Rule 434 of the Texas Rules of Civil Procedure provides for reversal of the trial court only when it appears that an error "was reasonably calculated to cause and probably did cause the rendition of an improper judgment in the case...." We do not agree with appellant that merely submitting the issues on punitive damages caused the rendition of an improper judgment in this case, in light of the fact that no punitive damages were assessed against appellant.

Appellant's sixth point is that the court erred in admitting plaintiffs' exhibit number 15, a repair estimate prepared by Knox, because it was hearsay and a summary whose underlying records were not made available to the opposing party. We overrule appellant's sixth point.

Knox, the damage appraiser, who testified at trial and was rigorously cross-examined by Imperial's counsel, prepared the repair estimate in question from field notes he had taken when he inspected the property. It was readily admitted by appellees that these field notes were destroyed as a result of office procedures two years after Knox's inspection. However, during the two years the field notes were in existence, Knox's repair estimate was submitted three times to Imperial.

The hearsay rule applies when "a document is offered in evidence which contains a written assertion by some one not a witness...." 1A Ray, Texas Practice § 790 (1980). Since Knox was a witness, the hearsay rule is inapplicable.

The Supreme Court of Texas, in discussing records which underlie summaries offered into evidence, has stated, "it is for the trial court in the exercise of its discretion to determine whether the opposing party had an adequate opportunity to examine the records." Black Lake Pipe Line Co. v. Union Const. Co., 538 S.W.2d 80, 93 (Tex.1976). The trial judge apparently concluded that appellant had ample opportunity to examine the records underlying the summary and we find no error in the admission of the repair estimate.

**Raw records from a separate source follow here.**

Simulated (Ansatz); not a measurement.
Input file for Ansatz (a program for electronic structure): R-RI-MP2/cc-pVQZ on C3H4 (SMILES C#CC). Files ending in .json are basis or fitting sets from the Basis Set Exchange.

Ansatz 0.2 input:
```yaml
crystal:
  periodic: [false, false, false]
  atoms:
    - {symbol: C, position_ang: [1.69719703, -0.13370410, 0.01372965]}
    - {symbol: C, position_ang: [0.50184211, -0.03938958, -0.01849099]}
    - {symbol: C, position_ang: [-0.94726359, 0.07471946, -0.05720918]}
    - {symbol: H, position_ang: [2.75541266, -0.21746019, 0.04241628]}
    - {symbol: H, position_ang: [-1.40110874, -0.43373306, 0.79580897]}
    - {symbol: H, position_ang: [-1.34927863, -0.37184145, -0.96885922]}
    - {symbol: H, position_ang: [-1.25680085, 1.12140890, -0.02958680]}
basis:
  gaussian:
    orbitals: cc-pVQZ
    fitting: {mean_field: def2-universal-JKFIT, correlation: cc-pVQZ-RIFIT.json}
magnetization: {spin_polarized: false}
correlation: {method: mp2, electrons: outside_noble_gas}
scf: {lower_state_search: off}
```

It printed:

In appellant's seventh point of error, it asserts there was insufficient evidence to support the jury finding of $9,930.43 as the cost to repair. We have reviewed the entire record, including Knox's testimony, and conclude that sufficient evidence was presented upon which the jury could find this amount as the reasonable cost of repair. Appellant's seventh point is therefore overruled.

Appellant's eighth and ninth points of error are argued together. In appellant's eighth point, it maintains the court should have granted its motion for judgment notwithstanding the verdict because its defense of increased hazard from the date of the original policy was established as a matter of law. Appellant's ninth point of error is that the court erred in refusing submission of a special issue on the increase in hazard from the date of the original policy. We overrule these points.

The evidence offered to prove increase in hazard is that water utilities were discontinued on November 30, 1976; that electric utilities were discontinued on December 22, 1976; that Jackson no longer occupied the premises, and that J. B. Wilson, a "squatter", was living there; and, that the house needed painting and screens.

An increase in hazard is shown by demonstrating a change in the purpose for which the building is used or in the condition of the premises. 32 Tex.Jur.2d Insurance § 281 (1962); Annot., 19 A.L.R. 3d 1336, 1340 (1968). All authority directs that only a substantial or material increase in hazard results in a forfeiture of the policy. National Union Fire Ins. Co. v. Richards, 290 S.W. 912, 916 (Tex.Civ.App.—Waco 1927, no writ); 32 Tex.Jur.2d Insurance § 281 (1962); Annot., 19 A.L.R. 3d 1336, 1340 (1968). We do not believe the changes in the condition of the property proved increased hazard as a matter of law.

*332 The original policy went into effect on February 7, 1974, provided coverage for three (3) years, and insured the property to $9,500.00. The renewal policy was effective on February 7, 1977 and insured the property for one (1) year in the amount of $11,000.00. The trial court submitted a special issue inquiring whether there was an increase in hazard between February 7, 1977, the date of the renewal policy, and February 8, 1977, the date of the fire. The jury answered there was no increase in hazard.

In Hartford Fire Ins. Co. v. Dorroh, 133 S.W. 465, 467 (Tex.Civ.App.—1911, writ dism'd), the court stated, "It is also the established rule that whether there has been an increase in the hazard or not must be determined by a comparison with the conditions existing at the time the policy was written." We found no Texas cases discussing whether this language refers to an original policy or a renewal policy.

Appellant's position is that any increase in hazard must be measured from the date of the original policy because an insured has the right to assume, when issuing a renewal policy, that the risk of the loss under both policies is the same. Appellant cites National Liberty Ins. Co. v. Kelly, 232 S.W. 895 (Tex.Civ.App.—Texarkana 1921, no writ) as support but we believe it is inapplicable to the fact situation at bar. As we read that decision, it is limited to the increased hazard which may occur when personal property is moved from one location to another. National Liberty Ins. Co. v. Kelly, supra at 896. In any event, in light of the changes in the terms of the policies, we do not believe that Imperials had the right to assume that the risk of loss on the renewal policy was identical to that on the original policy. It therefore was not entitled to submit a special issue on the increase in hazard from the date of the original policy.

Judgment of the trial court is affirmed.

NOTES

[1] During the pendency of this suit, National was merged into Lomas & Nettleton whereupon it intervened as a party plaintiff.

[2] National and Federal also sued Great Southwest Fire Insurance Company. It was dismissed with prejudice, however, before the trial commenced.